Closed bcoe closed 10 years ago
Could you explain what are you thinking about?
@piranna @rvagg @ceejbot, @marcellodesales, I'd like to add a foreground option to ndm, I'm picturing it would work like this:
If I understand the challenges we're facing, correct me if I'm wrong, I think this would make it easier to run npm Enterprise in a Docker container?
Upstart is a system service not present inside Docker containers. You could use init.d to daemonize a service, but that's more or less writing shell script boilerplate. What I'd like ideally is an npm run script target for each service in the npme package.json. Something like npm run registry-frontdoor
could fire off frontdoor with the correct options, in the foreground. Write a tiny bash wrapper to background it.
Couchdb needs the same treatment. Either I'll have to run that in a completely separate container (might be sensible) or find another way to launch it.
Ok, I see. This reminds me somewhat as a Docker init process (that probably is a bad thing), and have some similitudes to the patch I did to forever to read config from a file. It's not a bad idea, though, but the biggest problem I see is about how several services will be exec with the foreground
flag. Only allow one of them and exec it the last one, for example to show a shell or a system monitor?
@bcoe, If the purpose is to run in single container for npm enterprise, I would be looking at https://docs.docker.com/articles/using_supervisord/. As usual, Docker containers are used to decouple system dependencies as much as possible, so that it makes it easier to change/update/replace/remove containers independently. Multiple logs can be collected using techniques like http://jpetazzo.github.io/2014/08/24/syslog-docker/.

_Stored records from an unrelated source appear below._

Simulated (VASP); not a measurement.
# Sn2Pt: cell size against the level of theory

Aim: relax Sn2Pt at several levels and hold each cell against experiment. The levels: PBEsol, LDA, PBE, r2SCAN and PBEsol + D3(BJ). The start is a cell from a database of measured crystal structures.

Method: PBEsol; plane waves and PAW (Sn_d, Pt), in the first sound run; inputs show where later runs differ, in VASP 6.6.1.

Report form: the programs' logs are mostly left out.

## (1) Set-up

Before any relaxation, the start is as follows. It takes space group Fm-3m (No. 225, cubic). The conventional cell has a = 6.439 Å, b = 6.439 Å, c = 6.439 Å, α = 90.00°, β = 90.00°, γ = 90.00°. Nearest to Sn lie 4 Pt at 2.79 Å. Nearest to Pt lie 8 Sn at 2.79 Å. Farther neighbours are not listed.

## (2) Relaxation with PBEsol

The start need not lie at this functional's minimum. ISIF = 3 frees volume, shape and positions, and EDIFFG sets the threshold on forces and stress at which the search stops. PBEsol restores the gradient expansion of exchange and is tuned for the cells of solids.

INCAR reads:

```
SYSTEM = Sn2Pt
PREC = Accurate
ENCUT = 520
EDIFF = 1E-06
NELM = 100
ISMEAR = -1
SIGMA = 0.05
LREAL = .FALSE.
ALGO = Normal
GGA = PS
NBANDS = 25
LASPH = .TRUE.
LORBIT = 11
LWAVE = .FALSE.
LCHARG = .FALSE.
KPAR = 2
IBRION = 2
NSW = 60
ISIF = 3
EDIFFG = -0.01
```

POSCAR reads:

So, I would suggest using @ceejbot's former approach to use Couchdb separate... In addition, all the other services in different containers and all of them linked together. Docker will be logging persisting the output of the stdout automatically and you can view them using "docker logs"...
I think the most common use-case for npme in Docker would be just to try it out in a way that makes clean-up easy, if you complicate the Docker set-up by requiring multiple containers then you may take away this benefit ... perhaps ... Of course you could always distribute pre-made images via Docker Hub and have a simple script that bootstraps the required containers, that would be neat.
@rvagg @ceejbot I ended up adding Init.d support to ndm, which works better with Docker. There's now an npm Enterprise Docker container:
It would be great for docker if scripts could be executed in the foreground.